Professor
Santiago Pérez Benítez is the author of "El Fin de la URSS
y Cuba," in
Cuba en Crises: Perspectivas Economicas y Politicas (1994).
Megan
Lardner
Cuban-Mexican political relations,
characterized by Cuban Professor Santiago Pérez Benítez as
subtle and complex, have lost forward momentum through the
1990s in response to changing international influences and
internal politics in both countries.
"The pace of activism in the
relations between Cuba and Mexico has stopped," said Pérez,
a researcher for the University of Havana's Instituto Superior
de Relaciones Internacionales and the Cuban Foreign Ministry. "What
used to be a very active, very engaging foreign policy has
been reduced because of internal problems and because of
relations with the U.S.," he told an assembly of some thirty
students and professors at the Center for Latin American
Studies at UC Berkeley today.
The unique political relationship
between Cuba and Mexico is rooted in the proximity of the
two countries and Mexico's response to the U.S. economic
embargo of the island following Cuban President Fidel Castro's
rise to power in 1959. The Mexican cities of Veracruz and
Merida are two of Havana's nearest mainland neighbors, said
Pérez - who added that so is Miami. Mexico was the only Latin
American country that did not break relations with Cuba after
the embargo, Pérez said. In spite of that bond, which sparked
trade and diplomatic relations between Cuba and Mexico, the
relationship has changed in the 1990s due to internal and
external influences.
One predominant influence is
the United States. In 1995, President Castro outraged Mexicans
by saying that Mexican children knew more about the cartoon
character Mickey Mouse than they did about their own country's
history. The passage of the controversial U.S. Helms-Burton
Act in 1996 also affected Cuban-Mexican relations and the
economy of both countries, Pérez said. The Act threatened
foreign investors with legal suits and the denial of visas
to the U.S. if they bought and developed property in Cuba
claimed by a Cuban citizen or a U.S. citizen-to-be.

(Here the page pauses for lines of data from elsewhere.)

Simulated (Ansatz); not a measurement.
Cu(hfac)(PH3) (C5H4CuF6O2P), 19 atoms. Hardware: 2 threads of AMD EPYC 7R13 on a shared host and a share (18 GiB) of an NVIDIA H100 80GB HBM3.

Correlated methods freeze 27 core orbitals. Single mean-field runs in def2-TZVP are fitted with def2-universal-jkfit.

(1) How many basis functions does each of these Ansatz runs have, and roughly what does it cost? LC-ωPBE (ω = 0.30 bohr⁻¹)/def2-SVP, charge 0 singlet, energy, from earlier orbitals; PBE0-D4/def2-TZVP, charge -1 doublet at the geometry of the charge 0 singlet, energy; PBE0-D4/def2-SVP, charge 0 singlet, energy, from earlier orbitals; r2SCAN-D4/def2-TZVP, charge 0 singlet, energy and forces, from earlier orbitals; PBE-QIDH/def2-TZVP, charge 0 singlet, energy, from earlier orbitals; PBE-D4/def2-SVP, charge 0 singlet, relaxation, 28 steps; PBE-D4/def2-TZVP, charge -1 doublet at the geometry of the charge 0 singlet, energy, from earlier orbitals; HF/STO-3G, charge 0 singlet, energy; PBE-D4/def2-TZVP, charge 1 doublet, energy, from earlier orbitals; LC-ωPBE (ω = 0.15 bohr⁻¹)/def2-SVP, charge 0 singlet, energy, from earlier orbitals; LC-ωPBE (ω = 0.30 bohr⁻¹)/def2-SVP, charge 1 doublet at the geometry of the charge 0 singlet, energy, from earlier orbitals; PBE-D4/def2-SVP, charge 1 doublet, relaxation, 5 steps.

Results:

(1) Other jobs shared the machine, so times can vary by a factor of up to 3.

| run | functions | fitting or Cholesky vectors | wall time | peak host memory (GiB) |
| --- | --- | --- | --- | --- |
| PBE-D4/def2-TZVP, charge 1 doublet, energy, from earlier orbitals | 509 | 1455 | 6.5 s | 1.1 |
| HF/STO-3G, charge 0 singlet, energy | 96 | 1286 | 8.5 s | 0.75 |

"The Helms-Burton influence was
not only the effect of pulling out but also the effect of
restraining possible investments (for Mexico)," Pérez said.
Hoping to stay on good terms
with the U.S., most Mexican investors have steered clear
of Cuba, providing seductive opportunities for European and
some Asian countries to snatch up Cuban land for development,
Pérez added. In one instance, a Mexican company abandoned
a $400 million project to an Italian company. And though
it used to rank first in investment in Cuba, Mexico has slipped
to sixth or seventh, behind countries like Canada, China
and Spain, Pérez said.
The resulting loss of Mexican
influence in Cuba has occurred at a time when Cuba is gaining
more autonomy after suffering near-economic disaster in the
early 1990's when aid from the former Soviet Union ended,
Pérez said. Thus, Cuba does not need Mexican help as desperately
as it did in earlier years, and is less isolated in the international
scene than before.
For its part, internal politics
within Mexico have also led to weaker political ties between
Cuba and Mexico, according to Pérez. The 1995 economic crisis
in Mexico, which led to the devaluation of the Mexican peso,
caused the country to pull out of investments and to focus
on its own political and economic structure, the speaker
said. Social unrest - internationally recognized through
the Zapatista rebellion in southern Mexico - also created
internal tensions which preoccupied Mexican officials, Pérez
said.
But Pérez's prognosis was not
negative for the next millennium. Candidates for the 2000
elections in Mexico have visited Cuba, a move that reflects
the ties between their constituents and Cubans. He said that
the results of the election will dictate future relations
between the two countries, although in the coming year Mexican
politicians will be focusing on the domestic front. Though
relations appear stagnant arriving at the end of the century,
Pérez said, "There is room for increasing Mexican-Cuban relations."